Integer ID obfuscation techniques

2020-02-01 02:33发布

问题:

I'm looking for an easy and reversible method of obfuscating integer IDs. Ideally, I'd want the resulting obfuscation to be at most eight characters in length and non-sequential, meaning that the obfuscation of "1" should look nothing like the obfuscation for "2" and so on.

This isn't meant to be secure by any means, so this isn't a huge concern. Additionally, the integers I'll be obfuscating aren't large - between one and 10,000 - but I don't want any collisions, either.

Does anybody have any ideas for something that would fit this criteria?

回答1:

I derived an idea from Pearson hashing which will work for arbitrary inputs as well, not just 32-bit integers. I don't know if this is the exact same as Greg answer, but I couldn't get at what he meant. But what I do know is that the memory requirements are constant here. No matter how big the input, this is still a reliable obfuscation/encryption trick.

For the record, this method is not hashing, and it does not have collisions. It's a perfectly sound method of obfuscating a byte string.

What you need for this to work is a secret key _encryptionTable which is a random permutation of the inclusive range 0..255. You use this to shuffle bytes around. To make it really hard to reverse it uses XOR to mix the byte string a bit.

public byte[] Encrypt(byte[] plaintext)
{
    if (plaintext == null)
    {
        throw new ArgumentNullException("plaintext");
    }
    byte[] ciphertext = new byte[plaintext.Length];
    int c = 0;
    for (int i = 0; i < plaintext.Length; i++)
    {
        c = _encryptionTable[plaintext[i] ^ c];
        ciphertext[i] = (byte)c;
    }
    return ciphertext;
}

You can then use the BitConverter to go between values and byte arrays or some convert to base 64 or 32 to get a textual representation. Base 32 encoding can be URL friendly if that's important. Decrypting is as simply as reversing the operation by computing the inverse of the _encryptionTable.

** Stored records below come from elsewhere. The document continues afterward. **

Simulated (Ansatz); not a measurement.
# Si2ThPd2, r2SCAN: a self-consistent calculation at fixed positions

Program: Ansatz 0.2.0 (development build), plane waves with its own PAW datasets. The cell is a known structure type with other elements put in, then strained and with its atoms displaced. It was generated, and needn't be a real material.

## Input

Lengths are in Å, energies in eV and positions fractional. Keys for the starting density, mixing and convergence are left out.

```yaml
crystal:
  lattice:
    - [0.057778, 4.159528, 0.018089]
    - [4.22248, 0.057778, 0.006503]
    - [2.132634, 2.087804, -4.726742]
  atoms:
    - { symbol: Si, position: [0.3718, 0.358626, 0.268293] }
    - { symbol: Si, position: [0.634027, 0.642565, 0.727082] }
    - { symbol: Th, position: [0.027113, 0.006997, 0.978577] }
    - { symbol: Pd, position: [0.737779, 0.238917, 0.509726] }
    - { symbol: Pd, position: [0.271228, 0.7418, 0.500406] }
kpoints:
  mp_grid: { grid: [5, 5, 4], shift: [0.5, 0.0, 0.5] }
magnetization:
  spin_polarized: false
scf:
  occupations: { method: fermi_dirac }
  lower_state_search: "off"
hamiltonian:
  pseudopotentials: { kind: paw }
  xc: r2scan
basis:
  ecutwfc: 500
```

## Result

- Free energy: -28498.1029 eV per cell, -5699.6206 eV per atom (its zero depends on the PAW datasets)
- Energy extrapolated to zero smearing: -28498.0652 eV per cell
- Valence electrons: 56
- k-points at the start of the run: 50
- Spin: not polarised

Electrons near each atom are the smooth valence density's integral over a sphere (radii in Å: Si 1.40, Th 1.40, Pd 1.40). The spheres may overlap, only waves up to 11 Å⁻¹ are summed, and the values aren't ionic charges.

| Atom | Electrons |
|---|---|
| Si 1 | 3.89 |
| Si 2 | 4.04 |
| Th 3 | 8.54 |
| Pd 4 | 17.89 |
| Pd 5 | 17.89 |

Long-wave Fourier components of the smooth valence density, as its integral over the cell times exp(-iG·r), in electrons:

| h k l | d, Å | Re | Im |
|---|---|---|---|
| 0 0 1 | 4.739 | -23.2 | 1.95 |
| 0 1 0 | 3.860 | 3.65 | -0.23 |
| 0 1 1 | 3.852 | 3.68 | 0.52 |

    public byte[] Decrypt(byte[] ciphertext)
    {
        if (ciphertext == null)
        {
            throw new ArgumentNullException("ciphertext");
        }
        byte[] plaintext = new byte[ciphertext.Length];
        int c = 0;
        for (int i = 0; i < ciphertext.Length; i++)
        {
            plaintext[i] = (byte)(_decryptionTable[ciphertext[i]] ^ c);
            c = ciphertext[i];
        }
        return plaintext;
    }

You can also do other fun things if you're working on a 32-bit integer and only care about the numbers greater than or equal to 0 which makes it harder to guess an obfuscated number.

I also use a secret word to seed a pseudo number generator and use that to setup the initial permutation. That's why I can simply get the value by knowing what secret word I used to create every thing.

var mt = new MersenneTwister(secretKey.ToUpperInvariant());
var mr = new byte[256];
for (int i = 0; i < 256; i++)
{
    mr[i] = (byte)i;
}
var encryptionTable = mt.NextPermutation(mr);
var decryptionTable = new byte[256];
for (int i = 0; i < 256; i++)
{
    decryptionTable[encryptionTable[i]] = (byte)i;
}
this._encryptionTable = encryptionTable;
this._decryptionTable = decryptionTable;

This is somewhat secure, the biggest flaw here is that the encryption, XOR with 0, happens to be the identity of XOR and doesn't change the value (a ^ 0 == a). Thus the first encrypted byte represent the random position of that byte. To work around this you can pick a initial value for c, that is not constant, based of the secret key by just asking the PRNG (after init with seed) for a random byte. That way it's immensely more difficult even with a large sample to crack the encryption as long as you can't observe input and output.



回答2:

If you've only got about 10,000 integers then the easiest and most reliably way would probably be a mapping table between the integer and a randomly generated string. Either generate a bunch of random identifiers up-front that correspond to each integer, or just fill them in on demand.

This way you can guarantee no collisions, and don't have to worry about encryption because there's nothing to decrypt as the strings are not derived from the integers themselves.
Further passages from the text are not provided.